The European Insurance and Occupational Pensions Authority (EIOPA) is currently gathering data from pension plans across Europe as part of its stress tests for defined benefit (DB) and defined contribution (DC) pension plans and its quantitative assessment of the financial impact of the holistic balance sheet on DB plans. Pension plans are being encouraged to take part in this exercise to ensure that EIOPA’s findings are informed by as accurate and comprehensive data set as possible. To assist UK plans with this, the Pensions Regulator has issued a guide to help UK pension plans prepare the data that is needed.

What is the stress test?

The EU wide stress test for DB and DC pension plans is designed to test the resilience of DB plans to adverse market conditions and increasing life expectancy and to identify the potential vulnerabilities of DC plans. EIOPA plans to publish a report of the findings from this exercise in December 2015.

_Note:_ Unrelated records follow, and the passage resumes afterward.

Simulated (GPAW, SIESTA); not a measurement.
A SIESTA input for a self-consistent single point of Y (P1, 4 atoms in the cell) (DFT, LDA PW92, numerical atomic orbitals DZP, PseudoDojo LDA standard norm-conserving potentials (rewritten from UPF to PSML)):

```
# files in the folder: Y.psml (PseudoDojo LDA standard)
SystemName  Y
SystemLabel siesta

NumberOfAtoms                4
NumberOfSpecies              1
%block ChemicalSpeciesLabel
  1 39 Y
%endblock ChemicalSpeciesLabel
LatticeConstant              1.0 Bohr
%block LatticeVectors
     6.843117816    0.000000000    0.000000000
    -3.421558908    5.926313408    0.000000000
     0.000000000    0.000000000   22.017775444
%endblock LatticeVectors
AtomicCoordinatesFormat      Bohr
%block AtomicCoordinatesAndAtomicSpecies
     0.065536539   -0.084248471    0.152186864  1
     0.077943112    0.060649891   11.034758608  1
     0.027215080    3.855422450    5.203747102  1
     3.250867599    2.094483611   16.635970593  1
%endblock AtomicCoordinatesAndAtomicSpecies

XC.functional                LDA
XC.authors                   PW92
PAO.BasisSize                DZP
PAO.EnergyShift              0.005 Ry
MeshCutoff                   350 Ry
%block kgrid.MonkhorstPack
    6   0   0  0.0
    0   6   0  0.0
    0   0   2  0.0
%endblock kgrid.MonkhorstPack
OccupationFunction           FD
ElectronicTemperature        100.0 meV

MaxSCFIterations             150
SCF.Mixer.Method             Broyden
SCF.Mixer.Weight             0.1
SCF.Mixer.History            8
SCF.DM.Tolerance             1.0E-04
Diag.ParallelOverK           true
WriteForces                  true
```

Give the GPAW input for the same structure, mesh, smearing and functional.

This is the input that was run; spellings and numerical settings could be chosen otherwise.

What is the quantitative assessment?

EIOPA’s quantitative assessment is part of the further work on solvency for IORPs which EIOPA is taking forwards on its own initiative. This exercise is designed to assess the financial impacts of using an EU wide solvency assessment regime based on the holistic balance sheet on DB plans and to assess the appropriateness of the various proposals for the use of the holistic balance sheet set out in the consultation which EIOPA conducted in late 2014. The results of this exercise will be used by EIOPA to inform its advice to the European Commission (which it is due to deliver in early 2016) on a potential EU solvency regime for DB plans.

What do pension plans need to do?

Pension plans are not required to take part in these exercises. However, given that the UK has one of the largest occupational pension sectors in Europe and the potential impact that any new solvency requirements could have on DB plans in the UK, it is important that UK plans are properly represented and that the impacts of a possible future solvency regime on the UK are clearly shown, so that EIOPA’s advice to the Commission takes full account of this.

Plans are free to carry out the full calculations as set out by EIOPA and send the results to the UK Pensions Regulator. To help encourage participation and reduce the burden, the UK Pensions Regulator has issued a guide setting out various simplified approaches that plans can also take. These are:

  • a “basic option”, which involves plans sending the Regulator some limited but essential data inputs to allow it to combine these with its existing data
  • a “preferred option” requesting more granular data, which the Regulator believes should be relatively easy to obtain for most plans and will materially improve its results, and
  • a “more detailed option” that involves plans carrying out some of the calculations themselves on a best efforts basis.

The Regulator is asking plans to adopt the “preferred option” where the relevant data is easily available and it has tried to design this option to reflect as closely as possible existing data reporting and common practice amongst plans. Plans are encouraged to follow the more detailed approach where it is proportionate for them to do so.

Deadline for submitting data

The deadline for submitting data to EIOPA is 10 August 2015. Therefore, the Regulator has asked UK plans to submit data to it (using a spreadsheet which it has produced) by 3 August 2015.

Queries or more general questions about participating in these exercises can be sent to the Regulator at


Commenting on the stress test and quantitative assessment, Francois Barker, Head of Pensions at Eversheds says, “These exercises are being carried out on EIOPA’s own initiative and are a further demonstration of EIOPA's determination to continue to pursue the solvency agenda even though the holistic balance sheet is not part of the proposed new IORP Directive which is currently being considered by the European Parliament.”

It is important that UK plans take part and submit data to the Pensions Regulator so that the UK position is properly represented. In particular, it is crucial that the impact of the holistic balance sheet on UK plans is properly understood and taken into account by EIOPA and the other European institutions as the debate around new solvency rules for IORPs continues.”

These exercises also reflect the increasing impact of EIOPA and European regulation on UK pension plans. The new IORP Directive is due to be finalised next year. It is expected to contain new requirements on disclosure and governance and further provisions designed to encourage the establishment of cross-border arrangements.”